Yankees manager Joe Torre likes to point to both Cano and Melky Cabrera as two players who appreciate baseball for what it is -- a game -- and bring enthusiasm and energy to the contests in which they play. One of Torre's vivid memories is the Yankees' five-game sweep of the Red Sox last season, when seemingly everyone on the club was tight with anticipation except for Cano and Cabrera.
But even that carefree attitude was hindered somewhat by Cano's early season struggles. After finishing third in last year's American League batting race, the 24-year-old's first two months were underwhelming, as he batted .270 in April and .260 in May.
"I don't want to say he thought it was easy, but it's certainly more work for him now," Torre said. "The results aren't what he had last year, but that's what this game is all about, adjustments as you go along.
"He's not a quitter and he's going to be a special player, there's no question. It's going to take a lot of work and a lot of patience on his part."
So Cano heard the words of wisdom from the club's coaching staff. Hitting coach Kevin Long was among the most instrumental, gently pushing Cano along to a hot June in which he had logged 12 hits in his last 35 at-bats -- including a 2-for-4 performance in the series opener at AT&T Park -- going into Saturday's play.
"K-Long had been telling me, 'I don't worry about you. I know you're going to hit. You've just got to keep your confidence,'" Cano said. "When you struggle, you need somebody to give your confidence back."
Cano also said that Reggie Jackson, an advisor to the organization and a frequent contributor in clubhouse discussions, chipped in with a few memorable pearls.
Swing at strikes, Jackson told Cano. You don't need to worry. And, with Mr. October's words, Cano didn't.
"This is a guy, Reggie Jackson, who is a Hall of Famer in this game," Cano said. "It's not that I ever worried, but I want to help the team, too.
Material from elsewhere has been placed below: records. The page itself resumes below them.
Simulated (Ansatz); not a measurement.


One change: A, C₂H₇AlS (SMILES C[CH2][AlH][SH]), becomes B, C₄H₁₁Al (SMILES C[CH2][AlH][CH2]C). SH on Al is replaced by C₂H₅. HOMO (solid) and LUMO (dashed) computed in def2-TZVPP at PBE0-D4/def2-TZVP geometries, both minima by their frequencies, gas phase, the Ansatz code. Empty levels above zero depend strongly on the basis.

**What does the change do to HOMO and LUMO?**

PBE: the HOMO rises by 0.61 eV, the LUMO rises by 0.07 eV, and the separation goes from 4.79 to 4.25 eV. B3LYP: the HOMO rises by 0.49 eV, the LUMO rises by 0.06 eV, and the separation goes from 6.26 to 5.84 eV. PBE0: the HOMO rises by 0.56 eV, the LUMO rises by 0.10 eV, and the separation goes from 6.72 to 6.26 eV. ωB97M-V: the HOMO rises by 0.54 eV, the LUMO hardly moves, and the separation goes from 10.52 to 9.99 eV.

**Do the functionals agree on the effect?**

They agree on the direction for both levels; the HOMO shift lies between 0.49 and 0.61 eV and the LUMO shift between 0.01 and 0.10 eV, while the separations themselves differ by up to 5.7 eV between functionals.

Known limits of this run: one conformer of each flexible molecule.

"I wasn't doing my job, and we were losing games. Things are much better now. I never put my head down. It was early in the season. I just kept working hard."
Great performance: Perhaps, as third-base coach Larry Bowa suggested, Cabrera should be considered for an Oscar.
The Yankees outfielder was sprawled on the ground on Friday night after fouling a ball off his right shin against the Giants' Randy Messenger in the sixth inning, sending Torre and trainer Steve Donohue out to check on him.
"It obviously hurt a great deal," Torre said.
But Cabrera limped back to the box and found a way, ripping a ball to the gap in right-center field and racing all the way to third base, where Bowa called him a few choice words. Cabrera was sporting some treatment on the leg on Saturday, but said he was fine to play.
First things: Catcher Jorge Posada may make his second start of the season at first base in Sunday's series finale, Torre said, but no decision has been made yet.
Torre said that Posada, who entered play on Saturday 4-for-16 on the road trip, appears to be dragging a little bit and may need a day off; taking Sunday off would give him two days of rest with Monday's off-day. Wil Nieves is expected to catch starter Mike Mussina.
Bombers bits: Expect left-hander Kei Igawa to get at least one more start in the rotation. Torre said the Yankees' goal is to have him "straightened out," but that he wasn't auditioning on Friday. ... Miguel Cairo started again at first base on Saturday. Andy Phillips has started just once since having his contract purchased on Tuesday. ... Torre needs one more victory for 2,010 in his career, which would give him sole possession of ninth place on the all-time list. Torre tied Leo Durocher with Friday's win.
Coming up: The Yankees will wrap up their weekend by the Bay on Sunday, matching up with the Giants for one final contest.
Mussina (3-4, 5.10 ERA) will get the call for New York, with left-hander Noah Lowry (6-6, 3.74 ERA) going for San Francisco. First pitch is slated for 4:05 p.m. ET on the YES Network.